Movie review of "Whatever Happened to Kerouac?"
The “Beats” (circa 1948-1960?) are sometimes cast as proto-hippies: Bohemian; anti-establishment; aflame with the exotic and taboo; worshippers at the Dionysian fount of creativity; nonconformists—now nihilist, now visionary; poets of the absurd and the profound; idolizers of Charlie Parker’s jazz. Theirs was gut-existentialism and “Beat Zen,” Hindu cosmology and nuclear eschatology. “To be Beat,” wrote Kerouac, “was to be at the bottom of your personality looking up.” Beat was birthed by the misfits, the downbeat, the offbeat—not by the poor urchins who could manage no more than sleeping in parks and begging money, but by the artistic urchins who gave a voice to their rebellion and (somehow) got published.
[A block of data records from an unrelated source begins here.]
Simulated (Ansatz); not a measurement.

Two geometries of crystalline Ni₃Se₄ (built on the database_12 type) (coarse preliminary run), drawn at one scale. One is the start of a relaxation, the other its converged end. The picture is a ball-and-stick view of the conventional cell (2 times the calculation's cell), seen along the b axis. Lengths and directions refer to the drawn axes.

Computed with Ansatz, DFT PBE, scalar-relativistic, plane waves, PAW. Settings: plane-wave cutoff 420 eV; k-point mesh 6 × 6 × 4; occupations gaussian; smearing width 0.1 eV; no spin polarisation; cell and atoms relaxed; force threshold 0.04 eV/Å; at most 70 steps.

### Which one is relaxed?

Kerouac was arguably magnificent at times—churning out rambling, but poetic prose—despite the fact that he was dubbed by one of the literati as “a Neanderthal with a typewriter.” The film is appropriate punctuated by Kerouac reading chunks of prose on “The Steve Allen Show.” Kerouac’s work was impassioned and original; he invented a genre of continuous, spontaneous narrative seen in novels such as The Dharma Bums and On the Road which was written at high speed on a continuous sheet of paper a hundred feet long. Beat poet Allen Ginsburg called it “a magnificent single paragraph several blocks long.”
But Kerouac burned bright but briefly, then burned out rapidly, because being Beat meant being a rogue. As the interviews with family, friends, and acquaintances make plain, Kerouac was a drunk (who drank himself to death), an adulterer, a drug user, and a buddy of more of the same kind of misfits of the day such as William Burroughs (homosexual and junkie), Allen Ginsberg (homosexual and sometimes psychotic), and other assorted thieves, dopers, and thrill-seekers.
But decadence was heralded as transcendence and orgies as oracular. Cultural critic Carl Raschke notes that “Kerouac was self-consciously attempting to depict the whirl of sensation as the key to cosmic understanding, as a vehicle of liberation: though he left little distinction between the liberation of the mind and libertinism of the youthful rake and rebel.”
Decadence was avant-garde, and was touted as the engine of artistry. But the gaunt, sour, bitter faces of many of his now aged or recently deceased compatriots reveal that debauchery indeed debauches—even debauches the Beats, and especially Kerouac. Handsome, lithe, and vigorous as a young man, middle age found him to be bloated and beaten beat.
Particularly pathetic are short clips of William F. Buckley’s “Firing Line” in 1969. Buckley presided over the intellectual debris of a quasi-incoherent Kerouac who was asked to consider the relationship between Beats and Hippies. An unflappable Buckley gracefully withstood Kerouac’s juvenile ramblings, seeking to bring coherence out of chaos. Buckley smiled knowingly. Kerouac smirked contemptuously—an appropriate Beat response, perhaps. A rummied out rebel without a cause met a conservative rebel with a cause. The juxtaposition was telling, almost painful.
Kerouac at his best may have unmasked some of the pretensions of a complacent, self-righteous, post-war America; he may have celebrated elements of life—such as bebop jazz—that were unjustly ignored by others. But he exacted too high a price. By going “on the road” he deserted the Protestant work ethic that undergirds a productive and healthy culture, exchanging postponed gratification for immediate gratification (and addiction), exchanging hard work for protracted play—and encouraged others to follow suit. His promiscuity denied the sanctity of the family. (We see several clips of his abandoned daughter reflecting on her father’s life.) But Kerouac and friends corrupted more than themselves; they inspired a whole counterculture—as William Burroughs notes in the film—that both amplified and refined the Beat spirit of nonconformity, hedonism, and Eastern religious intrigue. And don’t we even hear something of “the beat” in the punks?
The film reports that Kerouac said that because he was a Catholic he couldn’t commit suicide, so he decided to drink himself to death (which is really gradual suicide). Although his prose drew inspiration eclectically from Buddhism, Hinduism, and just about anywhere—Beat was nothing if not unsystematic—several friends and his priest tell us that Kerouac was entranced by the crucifix, and painted pictures of Christ and cardinals toward the end. Yet no conversion was evident—only an alcoholic’s eroded body, mind, and soul. It seemed he never caught the spirit of the one he could not forget. Jesus said “seek and you shall find.” Jack Kerouac must have been looking in all the wrong places.